The opinions expressed by columnists are their own and do not necessarily represent the views of Townhall.com.

President Obama has spent much of the past six months talking about all the things he inherited from George Bush. Unfortunately there are a lot of things he did not inherit from Bush, among them how to be the leader of the free world. The uprising in Iran has revealed Obama’s lack of leadership, but even worse, an apparent weakness when it comes to speaking up for freedom for everyone in the world.

Obama’s stated willingness to sit down and negotiate with Iranian madman Mahmoud Ahmadinejad without preconditions was a source of concern for many Americans during the election, but “hope’n change” was evidently more important to the majority of voters . Not surprisingly we now have a president who stayed silent on the protests in Iran for days, then issued only a tepid statement, followed by several similar comments.

Those on the left, and some on the right, have praised President Obama’s approach. George Will said, “The president is being roundly criticized for insufficient rhetorical support for what's going on over there. It seems to me foolish criticism. The people on the streets know full well what the American attitude toward that regime is, and they don't need that reinforced.”

I don’t know that the people on the streets do “know full well what the American attitude toward that regime is.” They know what it was. (Does “axis of evil” ring a bell?) But maybe they also know how strongly President Obama has denounced his predecessor’s approach to foreign policy and his world view in general. Add to that Obama’s recent response to the protests and there are probably a lot of people around the world who don’t “know full well” what the American attitude now is.

President Bush spoke forcefully, and often, about freedom and liberty and democracy. The often tongue-tied public speaker Bush was most eloquent and at ease when talking about those principles. His desire to see freedom and democracy spread throughout the world is deeply heartfelt and that was evident in his speeches.

Ken Wheaton wrote about Obama’s response on his blog, “We don’t have to bomb Iran. We don’t have to be bellicose. A statement of support from the United States would show that our government actually cares about the PEOPLE of Iran. God knows that Americans of all stripes–via Twitter and other media–are making that clear…As someone said yesterday, “He’s trying to vote ‘present,’ but he can’t.” He’s the president now, not a junior senator from Illinois. He should act like it.”
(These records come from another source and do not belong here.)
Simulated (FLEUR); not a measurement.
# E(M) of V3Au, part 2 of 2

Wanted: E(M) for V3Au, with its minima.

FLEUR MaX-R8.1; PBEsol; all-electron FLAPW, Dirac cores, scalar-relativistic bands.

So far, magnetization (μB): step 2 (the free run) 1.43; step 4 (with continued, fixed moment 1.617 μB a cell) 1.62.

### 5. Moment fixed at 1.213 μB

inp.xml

When Barack Obama ran for president, many said they supported him because they wanted the rest of the world to like America again. Being liked is nice, but every true leader knows it is far from the most important thing when it comes to leading.

To some extent President Obama has relinquished our country’s role as leader of the free world. He is reacting rather than leading. It is not necessary, nor would it be wise, for Obama to make the United States the issue. But what he could do is use some of his famous speechifying to really inspire and encourage those seeking freedom. There are people literally giving their lives in the streets in the pursuit of freedom and the supposed leader of the free world has been largely silent.

President Obama’s wait and see and try to say as little as possible approach on Iran stands in stark contrast to that of President George W. Bush. I wish Obama had inherited George Bush’s passion and commitment to those pursuing liberty and democracy around the world.

The following is from Bush’s 2006 State of the Union speech:

“Every step toward freedom in the world makes our country safer, and so we will act boldly in freedom's cause. Far from being a hopeless dream, the advance of freedom is the great story of our time…”

“At the start of 2006, more than half the people of our world live in democratic nations. And we do not forget the other half -- in places like Syria and Burma, Zimbabwe, North Korea and Iran -- because the demands of justice and the peace of this world require their freedom as well. No one can deny the success of freedom, but some men rage and fight against it…”

“Democracies in the Middle East will not look like our own, because they will reflect the traditions of their own citizens. Yet liberty is the future of every nation in the Middle East, because liberty is the right and hope of all humanity. The same is true of Iran, a nation now held hostage by a small clerical elite that is isolating and repressing its people. The regime in that country sponsors terrorists in the Palestinian territories and in Lebanon, and that must come to an end. The Iranian government is defying the world with its nuclear ambitions, and the nations of the world must not permit the Iranian regime to gain nuclear weapons.”

“America will continue to rally the world to confront these threats. And, tonight, let me speak directly to the citizens of Iran: America respects you and we respect your country. We respect your right to choose your own future and win your own freedom. And our nation hopes one day to be the closest of friends with a free and democratic Iran.”

That’s what it sounds like when the leader of the free world speaks.